It was already a frantic day in the Donald Trump presidential transition: The incoming president had attacked a reporter at a circus-like press conference, and a series of Cabinet confirmation hearings were producing fireworks.
Then a little-known civil servant took the stage and delivered the most stunning turn of all.
Walter M. Shaub, the director of the previously obscure Office of Government Ethics, was speaking at the staid Brookings Institution, and he lit into the incoming president for his plan to separate himself from his business empire.
Trump had ignored the advice of most outside ethics lawyers, who wanted him to sell all his holdings to avoid conflicts of interest. Instead, Trump announced he would sell nothing and turn the business over to his sons.
Shaub called the plan “wholly inadequate” and said it would leave Trump open to suspicion of corruption.
Then he invited the president-elect to think about sacrifice.
“It’s important to understand that the president is now entering the world of public service,” he said. “He’s going to be asking our men and women in uniform to risk their lives in conflicts around the world. So, no, I don’t think divestiture is too high a price to pay to be the president of the United States of America.”
The speech on Wednesday astonished some observers in Shaub’s field. Lofty speeches about patriotic duty are normally the bailiwick of lawmakers on Capitol Hill, not wonky government lawyers who work behind the scenes and comb through reams of paperwork.
“The whole thing was extraordinary, I think,” said Don Fox, a former general counsel and acting director of the ethics office. “No OGE director has ever done anything like that.”
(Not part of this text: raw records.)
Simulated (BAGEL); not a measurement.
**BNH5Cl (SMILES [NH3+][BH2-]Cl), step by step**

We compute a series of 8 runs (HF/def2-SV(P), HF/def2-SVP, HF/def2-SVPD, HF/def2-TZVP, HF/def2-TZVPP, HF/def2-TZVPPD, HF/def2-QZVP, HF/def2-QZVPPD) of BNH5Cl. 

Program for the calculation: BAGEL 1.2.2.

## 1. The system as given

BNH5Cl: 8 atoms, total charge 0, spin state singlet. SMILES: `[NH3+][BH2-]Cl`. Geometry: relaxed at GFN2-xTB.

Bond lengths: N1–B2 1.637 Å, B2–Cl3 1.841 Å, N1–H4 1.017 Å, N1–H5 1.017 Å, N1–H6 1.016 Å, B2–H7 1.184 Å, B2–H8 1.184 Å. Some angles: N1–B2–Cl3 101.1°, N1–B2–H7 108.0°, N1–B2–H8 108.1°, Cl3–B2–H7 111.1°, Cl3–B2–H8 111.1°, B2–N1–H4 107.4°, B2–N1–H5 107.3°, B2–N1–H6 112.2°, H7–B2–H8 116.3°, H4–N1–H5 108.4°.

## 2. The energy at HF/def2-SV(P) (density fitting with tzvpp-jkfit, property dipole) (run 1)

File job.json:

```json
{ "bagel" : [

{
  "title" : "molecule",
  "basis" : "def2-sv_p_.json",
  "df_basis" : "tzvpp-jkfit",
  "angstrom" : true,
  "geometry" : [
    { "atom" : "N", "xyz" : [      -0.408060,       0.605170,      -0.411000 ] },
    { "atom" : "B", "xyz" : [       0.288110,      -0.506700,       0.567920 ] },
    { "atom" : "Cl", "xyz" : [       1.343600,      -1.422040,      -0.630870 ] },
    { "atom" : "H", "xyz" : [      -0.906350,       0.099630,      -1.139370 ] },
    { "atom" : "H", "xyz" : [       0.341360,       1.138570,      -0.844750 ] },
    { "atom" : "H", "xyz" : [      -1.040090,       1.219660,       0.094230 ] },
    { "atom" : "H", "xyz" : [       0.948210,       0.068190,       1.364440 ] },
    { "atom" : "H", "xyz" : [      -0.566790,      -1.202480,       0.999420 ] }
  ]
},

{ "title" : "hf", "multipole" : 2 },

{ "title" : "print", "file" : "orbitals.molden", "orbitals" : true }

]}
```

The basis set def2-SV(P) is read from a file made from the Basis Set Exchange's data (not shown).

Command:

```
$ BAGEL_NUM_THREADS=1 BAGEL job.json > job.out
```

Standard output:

Shaub’s agency is nonpartisan and advises executive branch officials on how to avoid conflicts. It also picks through the financial records of Cabinet appointees to look for potential trouble spots.
The office has no enforcement power, but Shaub could be in a position to act as a foil to Trump. He was appointed by President Obama, and his term runs into 2018.
Asked what would happen if Trump tried to fire the director, Fox said it was “really an uncharted question.” Such a move would almost certainly provoke a backlash, like when House Republicans moved to cripple the ethics office of Congress.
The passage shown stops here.